Binary and storage
Bits, bytes, and place values
A bit is one binary digit (0 or 1). A byte is eight bits and provides 256 distinct patterns, often shown as 0–255 unsigned. Binary place values double from the right: 1, 2, 4, 8, 16. Convert by summing places with 1 bits; convert decimal to binary by subtracting the largest fitting power of two.
Overflow occurs when a result needs more bits than allowed—255 + 1 in eight unsigned bits wraps to 0. The Ariane 5 story reminds you that real systems fail when width is ignored.
- Bit = single switch; byte = 8 bits
- 2ⁿ distinct values for n bits
- ASCII: 'A' = 65 (one byte in simple English text)
Compression
Ratios, RLE, and format families
Compression shrinks files for storage and transfer. Ratio = original size : compressed size (same units). 100 MB → 25 MB is 4:1 and 75% saved—do not swap those answers.
Run-length encoding (RLE) stores count + symbol for repeats (AAAA → 4A). It helps simple graphics, not noisy photos.
- Lossless: ZIP, PNG, FLAC — exact rebuild
- Lossy: JPEG, MP3 — smaller, some detail discarded
- Random data compresses poorly; repetitive data compresses well
Information and metadata
From raw values to answers
Data becomes information when processing answers a question. Filtering keeps rows that meet criteria; cleaning fixes typos, duplicates, and inconsistent formats before charts run.
Metadata describes other data—timestamps, device model, GPS in EXIF photo tags. Publishing photos without removing location metadata can expose places you never typed in the caption.
Correlation shows variables moving together; causation requires evidence that one drives the other. Summer heat can correlate ice cream sales and drownings without ice cream causing drownings.
Big data and society
Scale, models, and responsibility
Volume, velocity, and variety characterize big data. Fitness trackers illustrate velocity; mixed survey plus image archives illustrate variety.
Machine learning trains on examples. Biased or incomplete training data produces biased predictions. Sampling bias misrepresents populations; measurement bias comes from broken sensors or bad labels.
PII identifies people. Re-identification links “anonymous” rows back to individuals when fields combine narrowly. GDPR names strict EU personal-data rules you may cite on societal-impact items.
Lists and programs with data
Filtering, cleaning, and tracing
Filtering keeps rows that meet a rule; sorting only reorders. Cleaning fixes typos, duplicate rows, or inconsistent date formats before charts run. Pseudocode may loop through a list of sensor readings—each item still occupies bytes in memory.

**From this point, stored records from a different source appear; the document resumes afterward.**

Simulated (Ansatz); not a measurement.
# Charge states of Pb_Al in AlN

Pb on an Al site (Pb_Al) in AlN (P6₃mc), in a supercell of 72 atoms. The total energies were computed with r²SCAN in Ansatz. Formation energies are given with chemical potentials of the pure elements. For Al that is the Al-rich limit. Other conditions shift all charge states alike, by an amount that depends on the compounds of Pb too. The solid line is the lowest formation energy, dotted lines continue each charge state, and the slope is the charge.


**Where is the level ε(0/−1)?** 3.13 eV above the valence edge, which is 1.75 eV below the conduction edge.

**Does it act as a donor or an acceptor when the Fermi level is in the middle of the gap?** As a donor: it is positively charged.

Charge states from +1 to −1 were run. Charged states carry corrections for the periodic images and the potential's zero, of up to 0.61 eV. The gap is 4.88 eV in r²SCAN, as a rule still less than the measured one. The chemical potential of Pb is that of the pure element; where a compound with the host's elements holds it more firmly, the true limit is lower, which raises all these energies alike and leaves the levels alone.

Example: a list of daily steps [4200, 5100, 5100, 0] might need cleaning when 0 means the tracker failed, not that the student did not walk. Removing bad rows changes averages; document that choice in written responses.
Network size vocabulary
Mbps versus MB
Mbps measures megabits per second on a connection; MB measures megabytes of file size. Eight bits per byte means 8 Mbps is about 1 MB per second in ideal conditions—real networks add overhead, but AP items test whether you label units correctly.
How to use these notes with practice
Skim this page before class, then open the matching concept guide when a topic feels fuzzy. Pair with the cheat sheet for formulas and with fifty practice MCQs after you can explain each heading without looking.
Rewrite each bullet in your own words once per week. If you cannot explain overflow without reading, spend ten minutes on binary numbers before moving to compression.